I’ve been struggling with contentment lately… and by “lately” I mean for most of my life. Logically, I know I’m blessed beyond what I deserve, and I really don’t have any complaints about how things in my life are unfolding, but I sometimes get this nagging “what if” feeling that just won’t leave me alone. I struggle with feeling like I’ll finally be happy if x, y, or z happens only to achieve it and find myself surprised that nothing’s changed. I just end up wanting something new.
In some ways this is good, I guess. It motivates me to try new things and work to improve myself, but more often than not this eternal quest for something else, something more or different, leaves me feeling hollow.
The good news is that I’m finally figuring some stuff out like:
Whatever I think I’m lacking or will make me happy is immaterial. The subject is constantly changing, yet the restless feeling of wanting something new remains the same. Since I am the common denominator the answer must lie within me… somewhere. I’ve evidently hidden it really well.

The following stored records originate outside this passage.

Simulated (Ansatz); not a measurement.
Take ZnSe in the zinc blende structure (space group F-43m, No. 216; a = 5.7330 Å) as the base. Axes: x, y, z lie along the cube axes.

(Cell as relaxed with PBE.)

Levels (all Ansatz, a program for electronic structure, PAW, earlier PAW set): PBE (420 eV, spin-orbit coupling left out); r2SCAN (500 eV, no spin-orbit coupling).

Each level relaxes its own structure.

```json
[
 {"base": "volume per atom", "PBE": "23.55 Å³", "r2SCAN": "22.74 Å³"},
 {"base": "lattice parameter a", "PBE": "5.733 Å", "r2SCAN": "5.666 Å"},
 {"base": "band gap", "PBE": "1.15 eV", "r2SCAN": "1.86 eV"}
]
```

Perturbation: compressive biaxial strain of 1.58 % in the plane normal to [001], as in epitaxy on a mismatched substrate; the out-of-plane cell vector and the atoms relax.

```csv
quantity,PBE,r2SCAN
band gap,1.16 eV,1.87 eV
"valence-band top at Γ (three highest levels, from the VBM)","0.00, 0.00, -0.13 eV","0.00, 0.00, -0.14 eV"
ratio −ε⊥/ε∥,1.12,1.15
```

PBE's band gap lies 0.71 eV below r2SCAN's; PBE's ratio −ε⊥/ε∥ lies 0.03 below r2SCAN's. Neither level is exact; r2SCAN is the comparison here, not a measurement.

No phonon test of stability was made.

I’ve never felt this nagging lacking while keeping a gratitude journal. I was really great about keeping one in high school. The entries would get rather repetitive, but keeping a record of all I was thankful for was a really powerful exercise. I’ve since allowed life to get in the way, and I’ve deteriorated into someone who frequently feels uneasy and unappreciative. Not good. This also isn’t the model I want to be for my kids (so we can add guilty to that list now too).
Happiness will never come from outside of myself. I’m stubborn so I’ve tried over and over and over again to achieve what I think the picture of happiness looks like, but eventually the novelty wears off, and I’m back where I started. I need to start looking in new places… specifically within.
Things are rarely as they seem. When I was younger I bought into the lie some others had perfect lives. It wasn’t until someone said my life was so easy and perfect that it finally clicked that everyone is fighting their own battle. All lives have their own challenges, and the quote, “Comparison is the thief of joy” is very true.
Where does this leave me? I’m not really sure to be honest, but I think it’s finally sinking in that I’m never going to achieve contentment until I’m able to feel genuinely grateful for all I do and do not have. Looks like it’s also time to start up another gratitude journal.